When Other People focuses on the relationship between Joanne and David, who often are the only people either can relate to, Other People is at its most beautiful. Shannon’s performance is quiet—literally so—in a way that we rarely see her. As Joanna decides to quit chemotherapy, the film becomes a ticking clock to the inevitable, as we watch brief moments of Joanna enjoying her last days.

On the other hand, the usually nuanced Plemons is a mess of tics. Part of this could be seen as David’s awkwardness in returning to a town where he doesn’t belong, but it feels more emblematic of Other People’s portrayal of cliche-riddled gay characters. Much of the frustration that comes from David’s interactions with his father is that he’s just like everyone else, that his sexuality doesn’t define him. Except for some very tender moments between David and his ex—played by an excellent Zach Woods—every scene with gay characters other than David feels overblown and exaggerated.

David’s evolution through Other People is so gradual though, that for the majority of the film, we’re left seeing the events through the eyes of a sorrowful, judgmental, and self-centered character that is hard to sympathize with. Almost every character that David interact with is either looked down upon, seen as simple, or laughed off. When we see David in Sacramento—where people don’t get him—he alienates those who interact with him, but in the few scenes we see David in New York, he is open and accepting, even to those as self-interested as himself.

Other People’s strength comes in its incredible cast, which allows for typically comedic performers like the aforementioned Shannon and Woods to try something new and thrive. Whitford and John Early, who plays David’s only hometown friend Gabe, are both excellent in roles that have to overcome their banality and frequently do. But characters played by gifted comedians like Kerri Kenney and Matt Walsh are under-utilized, thrown in for a single joke before disappearing.
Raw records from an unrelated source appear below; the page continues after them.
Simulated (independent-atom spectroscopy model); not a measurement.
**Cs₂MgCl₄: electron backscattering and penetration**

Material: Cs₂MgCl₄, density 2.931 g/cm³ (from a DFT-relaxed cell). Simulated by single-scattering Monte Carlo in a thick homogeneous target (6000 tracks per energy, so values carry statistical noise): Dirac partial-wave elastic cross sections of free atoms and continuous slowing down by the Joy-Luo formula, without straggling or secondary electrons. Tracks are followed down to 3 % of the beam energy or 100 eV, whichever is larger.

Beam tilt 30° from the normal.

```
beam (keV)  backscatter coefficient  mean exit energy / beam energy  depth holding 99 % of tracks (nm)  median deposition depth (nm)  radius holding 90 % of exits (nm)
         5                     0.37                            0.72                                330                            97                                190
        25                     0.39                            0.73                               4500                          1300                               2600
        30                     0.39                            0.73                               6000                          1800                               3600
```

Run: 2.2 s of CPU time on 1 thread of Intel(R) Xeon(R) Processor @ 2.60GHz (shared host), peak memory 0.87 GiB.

Most of Other People is tonally all over the place, not quite finding the right mixture of comedy and drama this story clearly wants to find, but does improve in the film’s third act. Unfortunately, Other People’s script and character up until that point have been muddled, ending the film with a fizzle rather than a true impact. Considering that Kelly has been able to be relatable, yet personal with his comedy work, it’s a shame this very personal story doesn’t engage the way he wanted.